Greetings from the Boro;
I'm not going to lie my mood in the past month or so has been terrible; a combination of work related stress, stupidity, heartbreak, and the depression that followed the heartbreaking moment has made me one miserable motherfucker.
I was off the emotional high of our successful April 14th chase looking forward to what could have been a breakout year in chasing when things fell apart for me in a span of two weeks. Financial problems which were my doing creeped up on me at the worst possible time....2 weeks before my vacation. I had to stay behind while Ashley got to go and have a memorable chasecation. While she got to see a solar eclipse and 5 tornadoes on May 25th I had to deal with a pay cut and an angry owner of the company I work for over bad business and an investigation over his labor practices. I was at one of the lowest moods I felt in years; I wanted to have NOTHING to do with almost anyone during that period and I even took aggressive measures to keep people away from me (it resulted in hurt feelings which to this day I regret doing).

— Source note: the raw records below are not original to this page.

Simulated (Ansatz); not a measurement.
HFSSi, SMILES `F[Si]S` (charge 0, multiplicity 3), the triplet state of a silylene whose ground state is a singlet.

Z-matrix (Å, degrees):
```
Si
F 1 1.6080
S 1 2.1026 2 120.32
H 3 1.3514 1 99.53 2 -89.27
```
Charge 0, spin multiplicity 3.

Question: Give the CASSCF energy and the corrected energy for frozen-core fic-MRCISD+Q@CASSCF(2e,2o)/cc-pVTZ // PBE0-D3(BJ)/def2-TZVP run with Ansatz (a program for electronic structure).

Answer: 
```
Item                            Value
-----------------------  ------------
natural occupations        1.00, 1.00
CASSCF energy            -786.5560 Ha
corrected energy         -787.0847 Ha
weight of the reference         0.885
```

Fast forward to today which was an uneventful day for the most part until 3:00 PM when my boss called me in. As I made the walk to meet up with him my heart was racing faster than Usain Bolt on cocaine (thinking more bad news); he gave me a message and some paper work to fill out. That investigation from the state labor department yielded some wrong doings on the owner's part; he owed me back pay for skipping out on paying me over time (I work over 40 hours a week and was paid per day instead of per hour which is illegal in this state). I'm owed over $1,700 in back pay it may not seem a lot but for me, it was the miracle I was hoping for. My financial nightmare is over; within a month my debt will be wiped clean and I can focus on the future which of course involves chasing.
I've been having to stick to a tight budget just to make ends meet and even though I will be bringing in more money over the next month I have no plans to get off that budget because I have goals that cannot be accomplished without putting as much money as I can back.
This is a short list of what I want to accomplish in the next year or two:
Vacation- I still have plans on taking a vacation at some point this year (I'm targeting the week of the Weather Fest in Norman to go see some friends at that event and hopefully if possible get in a chase gambling on some secondary season magic).
Solo Chasing- This isn't an indictment on my chase partners they make chases more enjoyable even on a bust. Thing is they might not be around long (Jesse wants desperately to go home in Nebraska while Ashley may move to Norman); I have to be ready for that because I will likely be the last one leaving and until then I want to chase every chance I can get, but that's impossible to do without a car of my own. I also need a confidence booster and a feel of accomplishment and what better way for a young chaser like myself to have that than to do it on my own.
Relocation- I'm a fucking realist, and the reality is I won't be working at my job for two more years in fact I did pretty good being with that company for three years. I'm eventually going to have to move on and my heart is no longer in Tennessee no matter how much I love this state. My heart belongs in the Plains in Tornado Alley; my top two choices on where to move are Wichita and Fort Worth of course that's subject to change (sorry Norman you're a great town but you're not my idea of where I want to live).
There you have it for anyone wondering what I've been up to the past two months or so and what I hope to be doing in the future.